In Chapter 5 a detailed description was offered of George Bridge's attempt to change the overall management culture of Agricultural Division in amongst the major technological revolution going on in the 1960s and the broader social innovation implied in attempts to implement MUPS. Likewise Chapter 7 provided a comprehensive account of the attempts made by John Harvey-Jones to use the vehicle of a divisional organisation development unit around a more limited objective of changing the top structure of Petrochemicals Division from a purely functional to a matrix form, and also in a less focussed way to impact on the less explicit and tangible objective of influencing a predominantly hierarchical and authoritarian management culture in the direction of “relaxing its attitudes and behavioural processes”. No attempt can be made here to repeat those narrative accounts; rather the focus will be on drawing out some of the broad similarities and differences between the Agricultural and Petrochemicals (PCD) change processes, and between those two processes and the Mond and corporate change processes already discussed.

One similarity between the Agricultural and PCD change processes is that both occurred after, and were precipitated at least partially by, disturbances in the outer context of the two divisions. Billingham Division (the pre-1963 name for Agricultural Division) found itself in 1959 in a loss-making situation poorly placed to compete in its traditional markets. It had an out-moded technology and was being priced out of international markets by the high feedstock costs of its coal-coke fed processes of manufacturing ammonia for fertiliser. With 17,000 employees it was overmanned, and its functional structure was inappropriate for handling technical and market change. Its board and set of senior managers had been in post for many years, were interpreting their role in a hierarchical and formal manner, and there was evidence of increasing industrial relations problems. The sense of crisis which developed around these interrelated business and organisational elements led firstly to managerial action to change the technology. In fact the technological change which replaced coal-coke as the feedstock with oil which occurred between 1959 and 1964, was quickly followed between 1965 and 1970 by the construction of large new single-stream ammonia plants, and then a further change in feedstock from oil to natural gas. These changes meant plant closures and significant manpower reductions.

On the organisation structure front, Billingham Division had lost all of its Organic Cehmicals assets to the newly created HOC Ltd in 1958, had been required to change its name to Agricultural Division in 1963, and had also been stimulated by corporate pressure to move from a functional to a matrix structure in 1963. Millbank interest in the effectiveness or otherwise of the management of Agricultural Division also led to a new chairman, and four new directors of Agricultural Division being appointed from outside the division's existing management group around the period 1962–63. One of those five new board members was the new Personnel Director, George Bridge.

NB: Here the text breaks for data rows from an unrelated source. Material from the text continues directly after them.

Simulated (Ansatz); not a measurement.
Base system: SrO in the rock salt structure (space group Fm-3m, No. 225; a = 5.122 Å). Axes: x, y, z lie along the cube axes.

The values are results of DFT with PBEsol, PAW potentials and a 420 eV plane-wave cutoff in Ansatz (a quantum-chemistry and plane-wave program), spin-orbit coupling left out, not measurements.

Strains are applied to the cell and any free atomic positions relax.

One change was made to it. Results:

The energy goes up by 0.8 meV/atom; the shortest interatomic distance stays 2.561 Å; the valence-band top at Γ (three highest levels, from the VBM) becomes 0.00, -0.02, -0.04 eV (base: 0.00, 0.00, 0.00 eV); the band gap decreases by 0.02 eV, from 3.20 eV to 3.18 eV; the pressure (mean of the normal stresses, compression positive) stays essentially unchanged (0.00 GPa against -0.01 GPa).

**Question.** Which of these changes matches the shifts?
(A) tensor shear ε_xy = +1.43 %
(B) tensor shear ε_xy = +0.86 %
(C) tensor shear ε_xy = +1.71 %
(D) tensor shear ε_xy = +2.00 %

The above pattern of change in outer and inner context was also evident prior to the PCD structural changes of 1972, although to nowhere near the same extent. The HOC board had been galvanised into action by the main board's interest in implementing MUPS/WSA on the conflict-ridden Wilton site, by their own very poor business results during 1970 and 1971, by the realignment of divisional boundaries which affected them in 1971, and by John Harvey-Jones’s appointment as division chairman in July 1970.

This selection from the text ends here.